Top Five Horror Movies


by Andrew M. (10)
The month of all Hallows Eve is upon us; and to get in the spirit, here are some frightful, lesser-known horror movies.
1. House of Usher (Color/1960)
the-fall-of-the-house-of-usher-poster (1)
Shot in a mere 15 days on a relatively low budget, House of Usher is the finest example of director Roger Corman’s genius. Roderick, the last male of the Usher family, is determined to see the family line end, as he believes it is cursed. A sickly sweet macabre, this movie, based on the short story ‘Fall of the House of Usher’ by Edgar Allen Poe, is one of the best examples of American gothic horror. The line between the supernatural and the insane is blurred so that you never truly know whether the Ushers are insane or just cursed, as they believe.
2. Phenomena (Color/1985)
Phenomena, directed by Dario Argento, the Sergio Leone of Italian Giallo horror, has a style like no other horror movie. Whether this is a good thing or not I will leave for you to decide. The plot, though decent, has the potential to be so much better that it brings tears to my bloodshot-horror-movie-watching eyes. Jennifer Corvino, the daughter of a movie star, is sent to a girl’s boarding school in Switzerland. She has an unusual ability – a psychic link with insects. With the help of a wheelchair-bound scientist, she uses her gift to stop a serial killer from butchering young women. If you’re looking for originality and a creative cinematic style, this movie is for you.
3. The Brides of Dracula (Color/1960)
Very few horror movies can surpass the sheer awesomeness that is The Brides of Dracula. It is arguably the best of the Hammer House of Horror’s Dracula film serial, and should not be dismissed for its cliché name. The film pits the ever-resolute Van Helsing against the preeminent disciple of Dracula, Baron Meinster. Marianne, a beautiful young schoolteacher, is caught against her will in the last great battle between vampire and vampire slayer. This classic movie stands the test of time, but for the heartless among you who discredit films merely for their age, you’ll at least be sure it’s better than the Twilight saga.
4. The Revenge of Frankenstein (Color/1958)
The Revenge of Frankenstein is another fantastic film from Hammer House of Horror. Hammer was the British equivalent of Universal Studios when it came to horror, making their own versions of movies like Dracula, Frankenstein, and The Mummy. The Revenge of Frankenstein is one of the best Frankenstein films. It is wrought with powerful emotion like few other horror films of its time. Baron Frankenstein is desperate to avenge the destruction of his life’s work. Standing in his way is Karl, the tragic cripple who only wants to live a normal life. I have seen it twice. You should see it thrice.

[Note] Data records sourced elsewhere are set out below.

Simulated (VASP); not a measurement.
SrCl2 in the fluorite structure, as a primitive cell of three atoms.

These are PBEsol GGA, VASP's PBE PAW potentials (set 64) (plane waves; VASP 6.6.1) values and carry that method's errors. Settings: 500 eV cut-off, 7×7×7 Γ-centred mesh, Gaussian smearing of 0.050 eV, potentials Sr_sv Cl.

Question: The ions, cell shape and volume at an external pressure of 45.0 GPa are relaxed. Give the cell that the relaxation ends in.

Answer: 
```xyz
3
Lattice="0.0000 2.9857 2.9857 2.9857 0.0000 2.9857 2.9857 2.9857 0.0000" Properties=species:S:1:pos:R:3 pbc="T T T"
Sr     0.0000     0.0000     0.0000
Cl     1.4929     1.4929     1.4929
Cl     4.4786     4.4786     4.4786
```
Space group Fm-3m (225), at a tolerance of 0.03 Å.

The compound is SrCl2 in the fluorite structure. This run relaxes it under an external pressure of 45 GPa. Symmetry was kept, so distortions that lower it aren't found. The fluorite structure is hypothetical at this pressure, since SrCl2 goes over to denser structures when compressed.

5. The Changeling (Color/1980)      
The Changeling is a good example of what a haunted house movie should be like. John Russell is a pianist and composer who recently lost his wife and daughter to a car accident. In his attempt to rebuild his life, John seeks isolation in an old Victorian mansion, which happens to be haunted by the spirit of a murdered child. By today’s standards, this film is perhaps tame, as it contains no dismemberment of humans. I am an ardent dis-liker of horror films that are essentially Saw clones. This film was the original, quintessential haunted house movie and gives you fear, not disgust, and that’s refreshing. Like the trailer says, many movies can scare you, but few can really terrify you.